Minimalist Polenta, Three Ways

Polenta, Three Ways | Big Girls Small Kitchen

When you’re on the road, how quickly do you get sick of take-out and packaged snacks? For me, it’s about 30 seconds and/or four bites into my first mediocre buffet. That’s why I came up with three variations on one awesome recipe that you can make even in a basic on-the-go kitchen. Watch the video to see what I made.

WATCH NOW: 3 Polenta Recipes So Easy You Can Make ‘Em in a Hotel Kitchen!

At Extended Stay America, every room has a kitchen (not a mini kitchen, not a hot plate, but the real thing–equipped with a pot, a pan, bowls, utensils, a cutting board, and a knife–among other essentials). Inspired by the recipes guests were whipping up in their rooms, the hotel chain created the Cooking Away from Home Recipe Contest to let traveling cooks submit their best recipes for meals you can make on the road, without access to your stocked at-home pantry. You can vote for a recipe here.

So, what makes a recipe good for cooking when you’re not at home? Most importantly for me, the recipe has to require just a few ingredients, all of which are available at regular grocery stores, preferably in single serving sizes or at the self-serve antipasti bar or bulk section. If you plan ahead, you can pack olive oil, salt, nuts, and grains–like polenta. (Milk, sardines, almonds, butter, and beer each make an appearance here in part because of their single-serving packaging.)

Since polenta is kind of a blank canvas, I thought I’d encourage you to vote in the ESA contest by cooking on camera, showing off this cinch of a recipe for soft polenta and three great toppings, all easy to make on the road and enticing after a day of travel, meetings, or sight-seeing. Read on for the full recipes!

This post is sponsored by Extended Stay America. Read more about Away from Home Cooking, vote for a contest winner here, and share using #cookwithESA. If you’re excited to have a full-size kitchen next time you travel, book your stay at Extended Stay America. Thanks for supporting the sponsors that keep Big Girls, Small Kitchen delicious!


All the topping recipes are written to make 1 to 2 servings–I left them pretty loose because they are so simple and can be scaled up or down to your appetite. The base recipe for polenta, however, makes 5 to 6 servings. You can store the leftover polenta right in the pot (in the fridge), then reheat on the stove with more milk or water to thin it out. Alternatively, pour the polenta onto a plate, then cut out squares and re-crisp the next day in a frying pan as in this recipe. As you’ll see in the video, timing works best if you start the polenta, then cover and set aside before adding the milk. When you’re nearly done with your topping, add the milk and finish the dish.
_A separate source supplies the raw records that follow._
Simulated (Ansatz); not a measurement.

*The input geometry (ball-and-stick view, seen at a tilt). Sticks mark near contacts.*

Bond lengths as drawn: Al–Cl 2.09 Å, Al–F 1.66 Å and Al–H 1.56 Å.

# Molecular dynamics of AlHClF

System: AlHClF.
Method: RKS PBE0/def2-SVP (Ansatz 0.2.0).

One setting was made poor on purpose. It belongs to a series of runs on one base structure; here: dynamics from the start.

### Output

Polenta with Tomatoes, Bocconcini & Basil

About 1 cup cooked polenta (recipe follows)
Handful fresh bocconcini, halved
1 small tomato
Small handful fresh basil, leaves torn
Olive oil
Juice of half a lemon

Combine the bocconcini, tomato, basil, 1 to 2 tablespoons olive oil, a big pinch of salt, and some lemon juice in a bowl. If you have time, leave this to marinate for 30 minutes or so at room temperature. Either way, pile the mixture on top of a generous bowl full of polenta.

Polenta with Caramelized Onions, Green Olives & Sardines

About 1 cup cooked polenta (recipe follows)
1 can boneless sardines in olive oil
1 small or 1/2 medium onion, sliced
Small handful pitted green olives (from the antipasti bar)
About 1/4 cup beer (drink the rest!)
Small handful toasted almonds, coarsely chopped

Heat a frying pan over medium-high heat. Partially open the sardine can and let the oil drain out into the pan. Add the onions and cook, stirring occasionally, until the onions are golden brown, 15 to 20 minutes. Add the sardines, and stir to break them up. Add the olives and the beer, then let the beer simmer off, about 5 minutes. Taste for salt, adding a little if you need, then scoop over a big portion of polenta. Top with toasted almonds.

Polenta with Brown Butter Radicchio & Cherries

1 cup cooked polenta (recipe follows)
3 tablespoons butter
1 small head radicchio, cut into wedges, core removed
Handful fresh cherries, halved and pitted
Grated Parmesan

Heat a frying pan over medium-low heat. Add the butter and let it melt, then bubble, then slowly turn golden, about 5 minutes. (Watch carefully to prevent burning!) Turn the heat up to medium, then add the radicchio wedges and the cherries (cut side down). Cook for about 3 minutes, until the edges of the radicchio turn brown, then stir, breaking up the wedges and incorporating the cherries, cooking for another 2 to 3 minutes. Sprinkle with salt. Pile on top of a fresh bowl of polenta, then top with a generous sprinkle of polenta.

Easy Polenta

1 1/2 cups polenta (medium-grain cornmeal)
4 1/2 cups water
3/4 teaspoon salt
1 cup milk
1/4 cup finely grated Parmesan cheese

Put cornmeal in a medium saucepan along with 1 1/2 cups water and salt and whisk well to make a slurry.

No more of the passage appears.